Wordle Postgame Report, EXTRA Wordle Results to CATCH Up On
GAMES OF SKILL AND CHANCE DEP'T.
A Very Special Weekend Compilation of Wordle Results.
The Wordle Postgame Report is a brief analysis of a past game of Wordle, the five-letter-word guessing game now owned by the New York Times. Because Wordle runs seven days a week, and Indignity has been publishing Wordle Postgame Reports five days a week, we have developed a backlog of Wordle Postgame Reports, which we now collect in one big special catch-up presentation. If you do not play Wordle, Indignity encourages you to please skip this item. The existence of the Wordle Postgame Report does not constitute an endorsement of playing Wordle, of not playing Wordle, or of the New York Times.
June 21, GLOAT, 3/6
GOT TWO GREEN letters out of starting with CLEAR, on the L and the A. That gave two pretty big hints about the structure: an opening consonant cluster of something-L, followed by a diphthong of something-A. Some stuck switch in my brain kept trying to derive PLIAR from "pliers." but that wasn't a word, and even if it were a word, it wouldn't be a Wordle word. There weren't that many -L clusters to go through, were there? PLEAT would require the E, and the E was already gone. FLIA—no, FLOAT. What a nice uplifting word to win with, right there on round two! The F stayed gray, -LOAT turned green. Was this going to turn into another chute ride? How long could the chute last? SLOAT, no such thing, just my brain trying to wring it out of "sloe" and "shoat." Aw, heck: GLOAT. What else was left? There it was, GLOAT, all green. No reason to exult in my triumph. At least not until later, when I retroactively realized it could also have been BLOAT.
June 22, AWFUL, 3/6
WHEN I TRY to convince myself there's a strategy behind trying a different Wordle opener every day, beyond just the urge to fool around, the reason or rationalization I come up with is that I'm doing "high-variance" gameplay: it's less likely I'll hit on any of the letters, but if I do hit on any letters, I might know more about the word. This time I started with FLIER, and the F and L came up yellow. So there were two less frequent letters, and they were somewhere inside the word. Would they still be together? I couldn't immediately think of a word with an -FL- combination in its interior. Split them up: LOFTY. The F turned green in the middle position; the L stayed yellow, eliminating it from the front end of the word entirely. Two syllables, with no identified vowels yet and only two vowels left in the vowel-bag. What could it be but AWFUL? An adjective answer, like a double letter, is one of those things Wordle employs that feels a little tricky but also entirely fair. It was nice to catch it.
June 23, BRINK, 4/6
PART OF MY process of choosing a new starting word is to try to wipe the mind completely blank, which I did so well today that I put down CLEAT without even realizing I'd played CLEAR two days ago. It hit on absolutely nothing. Time for a completely different word in round two: POUND. A green N, and only that. Two more vowels left to try. I thought of BRINY, and wondered if it was Wordle-y enough. In a flash, so fast that I completely forgot about the N, I decided I liked GRIMY better. Hard Mode would have stopped me from playing, but I operate in a self-administered pretend Hard Mode, rather than activating the official Hard Mode. So I lost the N and got green on the R and I. That sent me circling back in the direction of BRINY, which would now have to be something slightly different: BRINK. A newspaper-writing word. Adequate, and here correct, as a Wordle answer.

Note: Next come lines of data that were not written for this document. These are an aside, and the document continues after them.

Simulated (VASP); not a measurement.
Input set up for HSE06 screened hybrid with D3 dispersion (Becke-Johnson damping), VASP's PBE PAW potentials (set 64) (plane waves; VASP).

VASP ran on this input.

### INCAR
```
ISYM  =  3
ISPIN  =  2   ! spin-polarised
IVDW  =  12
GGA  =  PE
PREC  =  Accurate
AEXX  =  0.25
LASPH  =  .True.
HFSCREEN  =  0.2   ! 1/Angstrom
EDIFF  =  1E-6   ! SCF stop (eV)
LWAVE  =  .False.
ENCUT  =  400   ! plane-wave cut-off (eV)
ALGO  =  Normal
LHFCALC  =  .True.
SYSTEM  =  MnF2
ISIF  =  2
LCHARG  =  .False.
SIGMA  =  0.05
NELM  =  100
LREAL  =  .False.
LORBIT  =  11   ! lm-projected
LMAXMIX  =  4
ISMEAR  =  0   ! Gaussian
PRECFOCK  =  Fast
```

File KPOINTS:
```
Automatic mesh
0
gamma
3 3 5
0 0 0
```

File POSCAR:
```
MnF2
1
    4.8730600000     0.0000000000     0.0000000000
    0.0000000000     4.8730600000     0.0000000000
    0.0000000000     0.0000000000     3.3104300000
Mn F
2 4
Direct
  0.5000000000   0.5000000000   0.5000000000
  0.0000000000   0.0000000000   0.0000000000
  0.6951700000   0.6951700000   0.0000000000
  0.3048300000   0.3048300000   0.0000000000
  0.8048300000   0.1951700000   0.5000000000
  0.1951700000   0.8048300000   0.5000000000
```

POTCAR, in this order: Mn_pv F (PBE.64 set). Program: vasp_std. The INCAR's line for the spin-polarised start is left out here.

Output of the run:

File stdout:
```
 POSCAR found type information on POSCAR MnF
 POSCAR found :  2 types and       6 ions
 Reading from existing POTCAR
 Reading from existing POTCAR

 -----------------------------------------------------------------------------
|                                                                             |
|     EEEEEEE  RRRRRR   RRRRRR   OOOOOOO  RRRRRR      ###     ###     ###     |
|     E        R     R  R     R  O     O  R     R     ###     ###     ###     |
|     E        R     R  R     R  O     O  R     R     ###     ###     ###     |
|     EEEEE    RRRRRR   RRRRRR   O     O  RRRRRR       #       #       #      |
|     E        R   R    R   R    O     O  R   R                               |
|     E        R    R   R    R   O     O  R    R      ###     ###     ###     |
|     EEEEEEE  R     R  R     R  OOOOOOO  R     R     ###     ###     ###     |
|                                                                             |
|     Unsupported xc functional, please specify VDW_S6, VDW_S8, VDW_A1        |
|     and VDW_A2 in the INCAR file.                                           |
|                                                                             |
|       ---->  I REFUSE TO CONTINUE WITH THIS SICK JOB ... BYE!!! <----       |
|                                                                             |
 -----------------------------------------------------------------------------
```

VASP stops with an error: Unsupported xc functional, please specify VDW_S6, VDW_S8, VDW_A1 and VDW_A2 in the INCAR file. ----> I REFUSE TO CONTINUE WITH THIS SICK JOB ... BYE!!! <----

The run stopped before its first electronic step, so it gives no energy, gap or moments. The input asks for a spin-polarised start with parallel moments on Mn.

In retrospect, if I'd successfully followed my own rules and realized I should play BRINY over GRIMY, I would have hit four out of five letters but then, with the G still unused, I would have surely wasted a turn on BRING, a better word, before getting to BRINK on the fifth guess.
June 24, SMITE, 4/6
HOPES FOR A quick win were forcefully struck down. HOIST as the opener got me a green I and a yellow S and T. Keep them paired, swing them to the front of the word, and STINK was clearly more fun to play than STICK. But—no, a green S, but a yellow T. With the S and I already in place, the only untried spot for T was fourth position. S _ I T _. The H was out of the game already, O or A didn't immediately suggest anything, and ending on TS felt like it would mostly be the dread plurals. E, then. SPITE! Confidence gave way to regular, lowercase spite as the P stayed gray. S _ I T E. Wordle would never dare do SHITE, as a bad word and a non-Americanism, plus, again, the H was gone. What was left? SWITE, SFITE, SCITE...argh, down in the far corner of the keyboad layout, of course, SMITE. Knock me dead. OK word, archaic but silly enough to make up for the archaism.
June 25, BEADY, 3/6
ONE BIG BREAKTRHOUGH for me this year has been figuring out, with the guidance of Tim Marchman and Albert Burneko, how to acceptably POACH an egg. Talk about solving puzzles! If you've got a big strainer spoon and some eggs, the essence of a nourishing meal is mere minutes away—over rice with some furikake, over sardines on an English muffin, at the bottom of a bowl of instant ramen to make it a serviceable lunch. Here, POACH got me a green A and nothing else.
Round two: STARE. A yellow E joined the A, and the word turned into a command: stare. And stare, and stare. It didn't look like much—only six letters eliminated, and two common vowels to work with—but the game had tightened up so much it was hard to see where the next word would come from. Putting the E right after the A would be weird; what Wordle words would have -AE- in them? But if the E went in front of the A, that would leave two blank spaces after the -EA-. And most of the obvious two-consonant combinations— -ST, -CH, -SH, -SP, -RS, -RP—were already gone.
This was the good kind of stuck to be. What could fill that opening at the end of _ E A _ _ ? How about a Y? HEAVY was out, because of the H, or anything with -TY or -RY. How about -DY? _ E A D Y ... BEADY. Just had to squint my eyes at it long enough.